What the Sun's Most Intense Solar Flare Looks Like

Sun ejected one of its most powerful flares this week.

ByABC News
May 7, 2015, 9:10 AM
NASA's Solar Dynamics Observatory captured these colorized images of a solar flare on May 5, 2015. Each image shows a different wavelength of extreme ultraviolet light that highlights a different temperature of material on the sun.
NASA's Solar Dynamics Observatory captured these colorized images of a solar flare on May 5, 2015. Each image shows a different wavelength of extreme ultraviolet light that highlights a different temperature of material on the sun.
SDO/Wiessinger/NASA

— -- This is muy caliente.

The sun let out one of its most intense flares on Cinco de Mayo. NASA captured the striking moment Tuesday in a series of photos showing the brilliant burst of radiation at different wavelengths.

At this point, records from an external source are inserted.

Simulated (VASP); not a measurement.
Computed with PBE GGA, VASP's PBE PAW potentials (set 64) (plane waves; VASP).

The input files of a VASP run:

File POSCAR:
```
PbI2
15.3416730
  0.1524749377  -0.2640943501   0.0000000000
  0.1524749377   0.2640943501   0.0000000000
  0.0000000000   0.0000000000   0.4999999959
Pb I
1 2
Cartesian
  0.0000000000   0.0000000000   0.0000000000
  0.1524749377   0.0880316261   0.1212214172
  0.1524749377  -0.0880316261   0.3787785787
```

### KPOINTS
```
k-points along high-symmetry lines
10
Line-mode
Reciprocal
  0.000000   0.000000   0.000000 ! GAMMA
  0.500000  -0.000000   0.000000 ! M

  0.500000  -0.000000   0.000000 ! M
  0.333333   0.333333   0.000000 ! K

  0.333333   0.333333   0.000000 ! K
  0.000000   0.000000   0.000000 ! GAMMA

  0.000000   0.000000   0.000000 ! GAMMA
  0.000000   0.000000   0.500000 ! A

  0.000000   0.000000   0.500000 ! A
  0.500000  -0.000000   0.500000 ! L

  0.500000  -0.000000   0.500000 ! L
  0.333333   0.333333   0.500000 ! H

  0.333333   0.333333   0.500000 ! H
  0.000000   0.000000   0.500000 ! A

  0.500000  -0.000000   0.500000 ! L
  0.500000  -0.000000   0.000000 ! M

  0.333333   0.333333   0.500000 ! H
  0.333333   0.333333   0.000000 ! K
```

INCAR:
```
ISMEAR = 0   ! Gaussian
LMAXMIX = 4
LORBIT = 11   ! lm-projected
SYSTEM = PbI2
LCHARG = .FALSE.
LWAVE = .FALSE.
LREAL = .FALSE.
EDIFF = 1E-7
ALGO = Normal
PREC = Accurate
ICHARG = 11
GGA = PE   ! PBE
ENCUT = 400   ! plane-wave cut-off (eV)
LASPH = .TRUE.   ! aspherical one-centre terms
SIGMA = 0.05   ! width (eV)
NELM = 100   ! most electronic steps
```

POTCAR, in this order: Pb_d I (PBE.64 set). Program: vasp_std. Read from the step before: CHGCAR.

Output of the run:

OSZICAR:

The solar flare, which peaked at 6:11 pm ET, gained an X-class designation from NASA, meaning it is among the most intense flares the sun can emit.

A composite image captured by NASA's Solar Dynamics Observatory shows a solar flare on the edge of the sun on May 5, 2015 with a graphic representing the Earth shown to scale.

Solar flares can't permeate Earth's atmosphere, but the strongest of the X-class can cause issues for GPS when it passes through the part of the atmosphere where those signals travel.